I love the hands-on learning this museum provides for kids and families.
First, we started with Africa.
We were able to explore the homes of the husband, the 1st wife, and the 2nd wife. We watched as workers repaired a straw roof. The kids looked at traditional household items, like pots and utensils.
We walked around the garden area and saw goats that would have provided for the family.
He seemed to be enjoying the warm sunshine.
After a short trip to Africa, we header to Europe. Here we were able to see homes from England, Ireland, and Germany. All the homes are original. They were painstakingly taken apart in Europe and brought to the United States and reassembled for this museum.
Our first country was England! Here we visited with a family getting ready for spring.
We jumped right in and started helping with tilling the soil. Nothing new to our kids.
The kids got a chance to dye Easter eggs with natural dyes.The purple eggs are from a crushed up beetle. The golden brown colored egg is from onions.
We visited with the sheep.
After helping out at the English farm, we headed to Ireland.
Here we visited the blacksmith shop, saw some ducks, and a sweet cat napping on a chair next to a warm fire.
After a quick stop in Ireland, we headed to Germany. Here we saw a variety of items from Germany.
A mouse catcher. Yuck! Thankfully the job of cleaning this contraption out usually belonged to the youngest child. Princess P was not too thrilled to hear that!
A child's wooden hobby horse.
A wooden clapper was out on the table during this time. It was used during the three days of the passion of Christ. Starting Holy Thursday, bells in churches wouldn't ring, so instead of ringing the bells during the consecration of the Eucharist, the altar servers would use the clapper. The bells would ring again on Easter Sunday! You can read more about it here.

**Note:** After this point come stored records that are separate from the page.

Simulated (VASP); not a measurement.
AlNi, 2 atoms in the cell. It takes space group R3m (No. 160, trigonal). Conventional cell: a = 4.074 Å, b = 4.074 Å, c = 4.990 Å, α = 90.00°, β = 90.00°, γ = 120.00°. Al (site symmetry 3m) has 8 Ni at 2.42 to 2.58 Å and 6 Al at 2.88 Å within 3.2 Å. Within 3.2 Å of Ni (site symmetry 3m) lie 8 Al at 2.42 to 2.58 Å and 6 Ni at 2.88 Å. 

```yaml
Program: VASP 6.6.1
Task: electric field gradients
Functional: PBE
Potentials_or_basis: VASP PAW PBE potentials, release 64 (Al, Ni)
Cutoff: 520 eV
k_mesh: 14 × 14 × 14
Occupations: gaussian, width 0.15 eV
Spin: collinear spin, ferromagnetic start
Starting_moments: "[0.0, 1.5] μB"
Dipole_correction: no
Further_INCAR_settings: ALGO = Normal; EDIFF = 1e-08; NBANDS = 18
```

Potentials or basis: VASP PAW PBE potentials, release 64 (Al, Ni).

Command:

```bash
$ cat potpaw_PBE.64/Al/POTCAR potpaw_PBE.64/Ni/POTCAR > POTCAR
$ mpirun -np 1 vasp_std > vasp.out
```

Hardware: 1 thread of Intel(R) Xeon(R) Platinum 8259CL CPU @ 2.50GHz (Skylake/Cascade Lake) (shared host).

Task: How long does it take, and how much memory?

We were even given a chance to look at a 200 year old Bible. It was in wonderful condition. Of course, since I don't read German, we weren't able to read the Bible. While visiting the German home, I was thrilled how the gentleman there was able to talk about how Catholic Germans homes would have been slightly different. He talked about how they would have had an altar instead of a prayer cabinet. He discussed various difference between a Protestant home and a Catholic home.
It was wonderful for the kids to be able to learn about some of their German heritage.
I really enjoyed visiting the old world section. It reminded my of the days when I traveled through Europe. Hopefully one day the kids will get to visit Europe themselves.